Digitalization and an increasing need for sustainability – hardly any development has shaped society as strongly in recent decades as these two megatrends. Both are characterized by complex relationships between different fields. Teachers need a solid knowledge of the topics they teach as well as  a way to encompass the interconnectedness of knowledge and connect students’ new knowledge to their existing knowledge. For this reason, it is of particular importance to address approaches to learning and teaching that are relevant when learning complex issues. These are predominant in sustainable science education. This paper provides an empirically backed discussion of concept mapping tools as a method to visually represent jointed facts in complex knowledge (Novak and Gowin, 1984). Based on a study of 71 school and university students in Luxembourg in 2019/20, insight is provided into participants' sustainability-related interests,attitudes, and understanding of a selected topic (namely ‘Soil and Sustainability’) analysed with a concept mapping tool.

The educational debate on effective ways of understanding learners’ competencies is not new (De Haan, 2010). The discussion has shifted its attention from contents and outcomes towards the processes that shape learning (Norman and Spohrer, 1996). A recent literature review examined different tools for the assessment of students’ sustainability competencies, with the result that 16% of the selected studies used concept maps, whereas the vast majority applied self-assessment and reflective writing (Redman et al., 2021).

Concept maps consist of so-called ‘concepts’ connected by labelled ‘links’. Meaningful units of at least two linked concepts are ‘proposition’. Regarding systems thinking competence, concept mapping is a promising tool for different types of learners: It can be paper-based or digitally generated, it can be used alone or interactively in partner or group work. Due to the emphasis on visualisation, it might stimulate enjoyable learning in sustainable science education for students who do not excel in traditional classroom activities (e.g., reading, reciting, etc.) and can be introduced in formal educational settings and extra-curricular activities (UNESCO, 2012). Digital concept maps easily allow for the reorganisation of the generated propositions during the (co-)creation of maps.

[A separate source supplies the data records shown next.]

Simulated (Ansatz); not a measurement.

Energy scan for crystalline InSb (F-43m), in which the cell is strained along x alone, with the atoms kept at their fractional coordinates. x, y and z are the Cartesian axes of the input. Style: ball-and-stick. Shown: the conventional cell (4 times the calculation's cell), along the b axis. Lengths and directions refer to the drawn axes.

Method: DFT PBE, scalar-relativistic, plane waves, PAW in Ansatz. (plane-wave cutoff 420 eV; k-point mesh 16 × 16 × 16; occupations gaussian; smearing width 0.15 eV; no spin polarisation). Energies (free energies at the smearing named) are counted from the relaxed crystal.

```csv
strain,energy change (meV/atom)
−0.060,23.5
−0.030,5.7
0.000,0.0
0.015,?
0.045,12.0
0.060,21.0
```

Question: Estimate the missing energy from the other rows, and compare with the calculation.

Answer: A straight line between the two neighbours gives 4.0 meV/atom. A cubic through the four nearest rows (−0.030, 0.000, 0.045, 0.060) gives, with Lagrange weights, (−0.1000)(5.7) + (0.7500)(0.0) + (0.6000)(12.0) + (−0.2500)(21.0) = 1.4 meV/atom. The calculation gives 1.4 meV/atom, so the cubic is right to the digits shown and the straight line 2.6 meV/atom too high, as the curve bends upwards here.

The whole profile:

Four classes in three schools (N = 55; 50.9% female; mean age 17) and a group of university students (N = 16; 50% female; mean age 23) participated in our study. The school students participated voluntarily as part of their classes using tablets or computers. University students participated in extracurricular sessions using computers or tablets. Students completed questionnaires on their sustainability-related interests and values. They generated two concept maps (paper-based and digital) on the topic of ‘Soil and Sustainability’, which are scored using a well-established rubric (modified to the topic of soil).

The additional questionnaire enables differentiating between student groups along the axes of gender, socioeconomic and migration backgrounds. In Luxembourg, educational disparities in math, German and French to the disadvantage of migrants and working-class students are well documented (Hadjar et al., 2015). Thus, this paper investigates whether similar disparities occur for knowledge on soil and system competence.

From a theoretical point of view, this study brings together approaches from transformative learning, educational inequality research, and user experience (UX) research. In this way, the paper deals with the following intentions: 1) describing interests and attitudes towards sustainability, 2) analysing and comparing participants’ knowledge about the topic of soil and system competence using (digital) concept maps and, 3) understanding the connections between the features of different mapping tools and learning success. Thus, our study may help to develop (digital) concept mapping tools for teachers and learners.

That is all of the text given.